Russia's central bank has cut its key interest rate today (March 13th) by one percentage point to 14 per cent, in a bid to stimulate the country's economy. The Central Bank of Russia (CBR) had already cut the rate to 15 per cent from 17 per cent at the end of January.
In a statement accompanying news of the cut, the CBR said it had taken into account that the "balance of risks is still shifted towards a more significant cooling of the economy." The rate rise strengthened the rouble against the dollar.
"We were of the view that with the Russian economy in recession this year, that the central bank could afford to front-load the rate cut slightly more than they did," Dan Salter, head of equity strategy at Renaissance Capital, told CNBC.
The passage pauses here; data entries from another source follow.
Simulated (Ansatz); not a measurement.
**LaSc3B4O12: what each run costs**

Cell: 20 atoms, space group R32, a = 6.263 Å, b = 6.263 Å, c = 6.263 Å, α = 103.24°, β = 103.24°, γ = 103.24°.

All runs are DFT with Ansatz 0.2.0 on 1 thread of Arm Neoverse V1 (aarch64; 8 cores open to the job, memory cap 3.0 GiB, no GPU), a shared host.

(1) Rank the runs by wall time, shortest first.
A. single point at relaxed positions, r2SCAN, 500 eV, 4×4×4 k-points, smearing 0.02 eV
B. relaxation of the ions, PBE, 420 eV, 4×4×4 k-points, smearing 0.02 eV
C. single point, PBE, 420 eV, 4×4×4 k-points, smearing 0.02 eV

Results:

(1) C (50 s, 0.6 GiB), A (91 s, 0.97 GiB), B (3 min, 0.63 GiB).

The country had increased interest rates last year up to 17 per cent to fight the decline of the rouble, which fell 46 per cent in 2014. The Russian economy contracted by 0.5 per cent in November, representing the country's first fall in gross domestic product (GDP) since October 2009.
The CBR also slashed its growth forecast today. It expects the Russian economy to contract by between 3.5 per cent and four per cent in 2015, worse than its January prediction of three per cent.
Western sanctions and declining oil prices have hit the country hard, as the economy relies heavily on revenues from oil exports. Production levels are not set to change after members of the Organization of Petroleum Exporting Countries voted against an output cut in 2014. Inflation is also soaring, hitting 16.7 per cent in February, with food prices jumping by 23 per cent compared to last year.